This is a specialist book for non-specialist readers — by which I mean in part that it is made highly accessible to anyone seriously interested by excellent and lively writing rather than by any dumbing down. It may be an odd thing to say about a history of the intersection of platonic philosophy and Christian and Judaic spiritual theologies, but actually it is great fun. A good read.
Nonetheless it is also odd and unexpected. One of the oddities is the curious balance of silence and confessional in the authorial voice. It is a sign of the times, I think, when a book of this substance tells the reader more about the author’s sexuality than about his relationship to the faith he is discussing. He does try, but clearly for ‘serious’ academics, even those as media savvy and sympathetic to the reader as Diarmaid MacCulloch, subjectivity remains an awkward problem.
But the real reason it is an odd book is because it is really two different books not quite seamlessly stuck together. The first is a history of the philosophical roots of silence within the Christian tradition and I found it wonderful. Because of its intellectual and conceptual interests we are spared another run through of sweet anecdotes about the Desert Fathers (whom I love — but there have been a lot of books recently telling us how sweet they were and this does not need rehearsing yet again). Instead, the early chapters of the book address the slow start to ‘silence’ in the Hebrew scriptures, and the crucial Hellenisation of both Judaism and early Christianity and how and why that led to a more distant and silent deity.
This is so well done, and makes really pretty obscure material entirely available and tasty for the interested lay reader. There is a fascinating passage on the somewhat obscure non-Chalcedonian churches, especially in Syria, along with an intriguing speculation (freely admitted to be speculation) as to what, if anything, they might have been learning about apophasis from the Hinduism and Buddhism, given how strong their trading connections eastward were.
But for me the best bits were later — the widely referenced, but deftly brisk, account of silence in Western Catholicism (anyone who finds Teresa of Avila ‘one of the most down-to-earth explorers . . . [who] made contemplation seem disarmingly possible even to those with little confidence’ gets my vote).
Then I was both admonished and informed by the discussion of silence within the Protestant traditions — material that was new to me, although it should not have been. MacCulloch is particularly good at finding telling human anecdotes to illuminate his denser intellectual account and more abstract concerns. (Although surely Catherine of Siena was no wife and mother: so egregious an error that it should have been picked up.)
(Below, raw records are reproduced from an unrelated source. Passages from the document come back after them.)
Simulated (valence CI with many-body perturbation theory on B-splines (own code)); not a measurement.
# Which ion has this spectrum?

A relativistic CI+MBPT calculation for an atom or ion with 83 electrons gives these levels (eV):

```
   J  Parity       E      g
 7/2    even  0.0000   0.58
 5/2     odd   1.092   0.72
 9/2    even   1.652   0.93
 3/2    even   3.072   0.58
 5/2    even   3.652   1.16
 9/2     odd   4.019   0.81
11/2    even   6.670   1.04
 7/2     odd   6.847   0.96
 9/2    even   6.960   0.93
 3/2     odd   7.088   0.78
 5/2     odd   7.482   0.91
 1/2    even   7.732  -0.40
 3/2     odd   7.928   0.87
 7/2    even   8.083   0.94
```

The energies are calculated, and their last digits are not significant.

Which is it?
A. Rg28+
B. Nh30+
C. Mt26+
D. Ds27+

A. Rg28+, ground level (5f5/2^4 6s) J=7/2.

The other book in this book is about an entirely different sort of silence. Rather than being about the positive aspects of mystical and contemplative prayer, this second book is about all the dark things that have been silenced, or which are allowed to remain unspoken, unacknowledged or even deliberately hidden. Christian anti-Semitism, slavery and child abuse are the issues he focuses on; but sexuality, women, attitudes towards truth-telling and several more topics are all mentioned in passing.
The relationship between silence and shame indeed needs more exploration and MacCulloch says something truly helpful here: ‘The Enlightenment practice of history, part science, part story-telling and pragmatic observation of human nature, is a great gift to Christian truth.’ But I felt that he failed to link these two silences together, and was not able to make enough space within a single volume to do justice to these difficult cultural issues. It really needs to be a whole book in itself and I hope he will write it soon.
In the meantime the final pages here have a rather breathless quality as we hurtle from homosexuality among Anglo-Catholic clergy, the shame of the Holocaust, the connections between music and silence, New Age mind-body-spirit publications and the positive role of mystical theology in ecumenical endeavours. The final section needs perhaps to be wrapped in a deeper meditative silence to support the complexities and pain of its subject.
Finally, a whole third of the book is taken up with notes and references and suggested further reading in a way that is generous and helpful and encouraging. For all the problems it raises this is a rich engaging book. Read it.